Will Fort Worth oppose SB4?
This week the Fort Worth City Council will consider whether to enforce Senate Bill 4 or join Austin, San Antonio, Dallas and Houston in opposing the bill in federal court. If it stands, the bill becomes law Sept. 1.
SB4 is part of a plan for mass deportation of immigrants. Police may stop and ask anyone on the streets, even those not suspected of a crime, for proof of citizenship. A driver’s license isn’t proof of citizenship.
This is like what Hitler implemented in Nazi Germany.
We cannot allow bigotry to overrule American values and freedoms
Cary Clark, Fort Worth
A free-market education for kids?
Public education spending in Texas is around $108 billion. The average annual school district expenditure per student is about $12,300. In contrast, a local Catholic school near me has a per-student cost of about $7,212 per year.
If the tax burden imposed by public school systems were abolished, wouldn’t education become a commodity subject to the forces of a free-market system?
Parents would determine what is to be taught and could choose the school the parents think would best do the job. Likewise, there would be competition among schools to attract students, improving the quality of education available.

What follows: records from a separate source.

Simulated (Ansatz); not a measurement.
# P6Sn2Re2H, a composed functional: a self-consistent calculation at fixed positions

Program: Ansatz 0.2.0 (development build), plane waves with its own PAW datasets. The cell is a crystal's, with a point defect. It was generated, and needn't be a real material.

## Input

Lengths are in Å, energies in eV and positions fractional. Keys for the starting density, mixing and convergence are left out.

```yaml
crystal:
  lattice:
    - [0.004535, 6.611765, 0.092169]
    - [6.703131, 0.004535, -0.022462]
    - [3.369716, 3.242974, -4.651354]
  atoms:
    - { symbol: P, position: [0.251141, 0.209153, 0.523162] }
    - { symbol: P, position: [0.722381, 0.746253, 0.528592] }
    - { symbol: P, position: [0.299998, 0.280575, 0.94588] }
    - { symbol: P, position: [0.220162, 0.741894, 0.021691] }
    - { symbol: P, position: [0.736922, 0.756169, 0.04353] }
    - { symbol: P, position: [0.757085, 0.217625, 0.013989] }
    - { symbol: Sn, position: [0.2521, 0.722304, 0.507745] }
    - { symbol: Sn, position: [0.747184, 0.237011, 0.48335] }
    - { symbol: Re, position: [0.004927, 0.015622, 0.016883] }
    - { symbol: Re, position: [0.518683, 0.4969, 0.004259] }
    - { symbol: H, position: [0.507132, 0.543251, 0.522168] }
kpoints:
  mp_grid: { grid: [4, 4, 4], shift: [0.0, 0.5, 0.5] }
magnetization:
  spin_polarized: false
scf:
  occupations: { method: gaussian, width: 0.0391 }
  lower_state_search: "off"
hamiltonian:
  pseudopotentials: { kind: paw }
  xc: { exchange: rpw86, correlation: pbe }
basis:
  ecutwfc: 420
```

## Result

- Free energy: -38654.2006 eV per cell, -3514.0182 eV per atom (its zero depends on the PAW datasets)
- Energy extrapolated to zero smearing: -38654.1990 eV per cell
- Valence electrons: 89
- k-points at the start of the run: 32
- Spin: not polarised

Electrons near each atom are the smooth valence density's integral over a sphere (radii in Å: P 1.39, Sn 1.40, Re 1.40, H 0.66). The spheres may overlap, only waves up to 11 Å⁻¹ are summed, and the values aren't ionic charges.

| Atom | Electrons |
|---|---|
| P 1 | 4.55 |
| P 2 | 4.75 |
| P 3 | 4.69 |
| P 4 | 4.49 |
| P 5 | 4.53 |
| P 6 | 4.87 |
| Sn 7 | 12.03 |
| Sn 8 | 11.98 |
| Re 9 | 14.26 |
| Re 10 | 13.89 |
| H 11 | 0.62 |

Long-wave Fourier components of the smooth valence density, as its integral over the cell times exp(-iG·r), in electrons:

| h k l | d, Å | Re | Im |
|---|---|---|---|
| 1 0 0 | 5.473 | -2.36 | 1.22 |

I think many of the discipline problems could be eradicated by abolishing the public schools. If a student doesn’t want to learn, why try to force him or her?
Michael J. Schneider,
Red lights can make you crazy
Fort Worth is suffering from red light insanity.
The combination of the new lights on West Seventh Street coupled with the excessive lights on Forest Park Boulevard or University Drive north and south of Interstate 30 and the Chisholm Trail Parkway is nothing short of mind-numbing.
West Seventh Street and Stayton Street (Museum Way), as an example, is not a symmetrical intersection, so it requires multiple changes to accommodate each direction.
Does anyone think seven minutes to go a quarter-mile is a bit much?
Between red lights and 110-car freight trains at 8 a.m., it can take 17 minutes to go 2 miles. This daily experience is an example of poor planning and the degradation of the small town charm the city used to have.
Fort Worth remains the best city in Texas, but it is a different place from 10 years ago. The city must figure out how to improve.
Todd Bennett, Fort Worth
Is Greene playing up GM deal?
Richard Greene leaves out facts and the truth about the General Motors deal but plays up the expectations that never materialize.
Had that real estate agent not negotiated the deals, Arlington would probably have used eminent domain. As for the jobs, only 400 are open to anyone in the metroplex, not just Arlington. He didn’t state the incentives Arlington doles out so generously, not just to GM, but the Rangers, Cowboys and others.
If these people paid their share of property and other taxes, the average home and business owner wouldn’t be paying what we do and getting the services we don’t. Always crying for more money.